In the US, today we get Initial jobless claims, the Philly Fed reading for May, CPI, housing starts and building permits. The data is obviously meaningless: if it's bad it means more QE, if it's good, it means QE is working. So any early futures weakness will be promptly transformed into a low volume buying spree by the algos - the only market participants who view the current ridiculous market as normal and are thus willing to engage the central planners who have made a diagonal straight line in stocks for the past 6 months the new normal.
Only the USDJPY matters for the S&P, so keep an eye on 103: this is the level that must be breached for yet another conclusive breakout in the US stock market which may take ou 1,700 by the end of the week, with everyone just laughing now.

SocGen with the usual overnight catalyst summary
Stocks in the US rallied yesterday for a ninth session in ten days (with Eurostoxx following in tow) against a background of weaker than forecast US data and frankly appalling eurozone Q1 GDP statistics. The first upward revision by the BoE of UK growth prospects in a long  while, solid Japan Q1 GDP data and talk of a ‘phase II’ growth plan there (PM Abe to make an announcement tomorrow?) has equity bulls eating out of the hands of central banks. Bond yields are not slavishly following stocks higher, something that can be attributed to the  benign inflation backdrop (to be underlined today by EU and US CPI data). A further slippage in commodity prices (Brent and WTI are down 5% from the May highs) is also keeping prices under control. The inverse correlation between commodities and the USD has been a powerful driver of currency markets and shows no sign of wavering, with participants determined to go long USD on dips. Though technically the USD has tiptoed into overbought territory against a number of G10 currencies (AUD, Swiss franc) and is close to overbought conditions against a couple of EM currencies (PLN, CLP), the appetite for USD is likely to stay elevated given the monetary easing tactics applied outside the US. A third ‘low’ US weekly claims number in a row today and five Fed speakers (of which two FOMC voters) should see the greenback cement its position, with participants ready to raise their targets for the dollar index on a break of 84.00. As we head into the closing stages of the week, it will be crucial for EUR/USD to hold its ground above 1.2877. Failure would encourage bears to step up the chase for a short term move to 1.2770.

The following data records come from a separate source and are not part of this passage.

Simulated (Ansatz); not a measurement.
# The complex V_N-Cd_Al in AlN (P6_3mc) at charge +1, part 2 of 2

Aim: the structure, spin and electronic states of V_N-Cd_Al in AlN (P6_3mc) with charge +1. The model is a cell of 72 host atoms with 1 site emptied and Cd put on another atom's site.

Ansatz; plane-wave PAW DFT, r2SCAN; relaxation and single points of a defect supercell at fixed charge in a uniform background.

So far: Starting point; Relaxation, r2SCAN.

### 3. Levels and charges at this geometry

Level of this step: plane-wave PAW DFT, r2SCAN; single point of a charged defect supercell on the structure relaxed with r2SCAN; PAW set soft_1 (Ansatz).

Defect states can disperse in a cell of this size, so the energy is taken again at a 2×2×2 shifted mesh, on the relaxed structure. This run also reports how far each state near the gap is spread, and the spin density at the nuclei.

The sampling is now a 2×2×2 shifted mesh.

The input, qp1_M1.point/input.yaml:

Eurozone peripheral yields have been subject to a minor correction in the wake of this week’s supply from Italy and Portugal, but the worst part of the move appeared to have passed yesterday. 10y Greece passed a milestone by dropping below the 700bp over bunds to 680bp, levels not seen since 2010. Today brings supply from France, but even after confirmation of the economy double dipping in Q1, there should be plenty of demand.
Japanese investors have been noted buyers of OATs for the last 16 months and the 100bp pick-up in 10y maturity over equivalent JGBs should still offer plenty of appeal. For EUR/NOK and USD/NOK, keep an eye on the Norwegian Q1 GDP release (consensus +0.3% qoq and mainland +0.8% qoq). USD/NOK has returned to the upper end of the two month range but has so far failed to extend convincingly above 5.90. Support for EUR/NOK runs at 7.4850.
DB's Jim Reid concludes the overnight recap
Another day another new peak for the S&P 500. The initial data-led weakness didn’t last for long before the index surged to an intraday peak of 1662 which is nearly a thousand points above the intraday lows seen during the depths of crisis in 2009. The index finished off the day’s highs but still up +0.51% higher to close at a fresh high for the second consecutive day. It was a good day for all major sectors except for Energy (-0.37%) whilst Consumer Staples (+1.04%) and Financials (+0.95%) enjoyed the best of the gains. In the single name space, yesterday saw Google add 3.25% after the company reported a music streaming service. That brought Google’s YTD gains to 29% which equates to a near 50% outperformance relative to Apple. There was little in the way of major news developments other than the poor data flow from both sides of the pond so it seems that the weight of central bank liquidity continues to overshadow everything else that is going on at the moment.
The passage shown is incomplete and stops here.